So on the products sales side we reported our June quarter results by about a month ago and we saw some really good momentum as a result of having that Blade cabinet to sell. Up until the launch of Blade in March 2013 we pretty much have the oldest products that of our competitors now with the Blade cabinet with the new CPU 3 platform and the capabilities of that platform we are able to generate greater demand from our customer base and indeed for the June quarter we believe all-in we had a 21% ship share in the U.S. and Canada and that what presented 40% sequential improvement over what we had seen in the March quarter.
In addition we were able to restart sales of the video gaming terminals to the taverns in Illinois right at the end of that June quarter. So between what we were able to sell in the months of March when we launched Blade and what we are able to sell during the June quarter we got 3,400 Blade cabinets out. And the performance on those cabinets is being quite strong I am going to show a slide demonstrating that, but in general it’s been averaging 1.5 times to 1.6 times house average over the 4 months period that we have the product out. This is G2E you can imagine we are going to be introducing a number of new video titles 40 new video titles for the Blade cabinet that you will see when you get to the floor tomorrow. And we have got a bunch of new series of products Supercharge Reels, Monster Progressive, Reel Intensity and the new generation of our Colossal Reel games which have been strong performers for WMS.

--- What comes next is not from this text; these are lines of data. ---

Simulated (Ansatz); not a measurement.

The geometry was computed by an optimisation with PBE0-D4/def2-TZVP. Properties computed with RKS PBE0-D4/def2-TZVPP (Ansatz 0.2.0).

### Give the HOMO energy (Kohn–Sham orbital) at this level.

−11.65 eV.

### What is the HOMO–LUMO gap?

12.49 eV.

In addition we are also going to bring out a 3-reel mechanical Blade cabinet and the importance for that for WMS is that in the past the 3-reel mechanical has been somewhat around 30% of our overall units sold but over the last 18 months, 24 months it’s only been about 5% of the products that we’ve sold, so having an updated cabinet with great content on it we are hopeful will also help us continue to grow our ship share.
So this is some performance data relative to Blade and there is sort of two columns of information here. The columns on the left are showing for all of the units that are out for the six titles that we launched to it the average index which you can see is 1.55 house average. And then – this is the left hand column side and the right hand columns we have the units that have been in the field for 4 or greater months. And here you can see that the performance is 1.50 times house average. This is very significant that we have been able to see continued strong performance at this level over an extended period of time and that’s certainly what is driving the demand that we are seeing for that product.
Here is a view of the Blade mechanical products and I know many of you followed WMS over the years have been nagging me for I don’t know how long when are we ever going to have a mechanical reel on top of the WMS gaming product branded with Monopoly? Well, you are going to see it at the show tomorrow. But we are also bringing out as I said the mechanical reel from the for products sales side coming out with eight new games we are expecting to launch this product in the March 2014 quarter and really get back into that mechanical reel business.
On the participation side we also launched a new cabinet style called Gamefield xD and we launched that also in the March ‘13 quarter and out of 6 months period we have been able to get out 1,500 of the Gamefield cabinets, so it’s been very well received. We have launched with two Wizard of Oz games followed then up with the Monopoly game and just recently launched an Iron Man game you can see in several of the casino properties here in the strip. At G2E we are going to be introducing two new brands for that cabinet style Clue and Beetlejuice and you can see the Beetlejuice game is here I strongly recommend you come through the booth and have one of our producers are product people demonstrate these products to you because they are a boatload of fun. And we are pretty sure that’s going to continue the strong performance of that product in going forward.
In addition we are also going to be introducing some new titles for some of the premium participation brands that we have placed in the past more Monopoly games more Wizard of Ox games sort of the ring games etcetera. And what we are trying to do is expand the footprint of those games that are in casino floors. At our zenith, we were just under 10,500 with and about 500 striking distance at this point in time and we are hopeful with the quality of product that we are bringing out and the performance of that product that people will see on their casino floors that we will be able to exceed the overall installed base high that we had achieved.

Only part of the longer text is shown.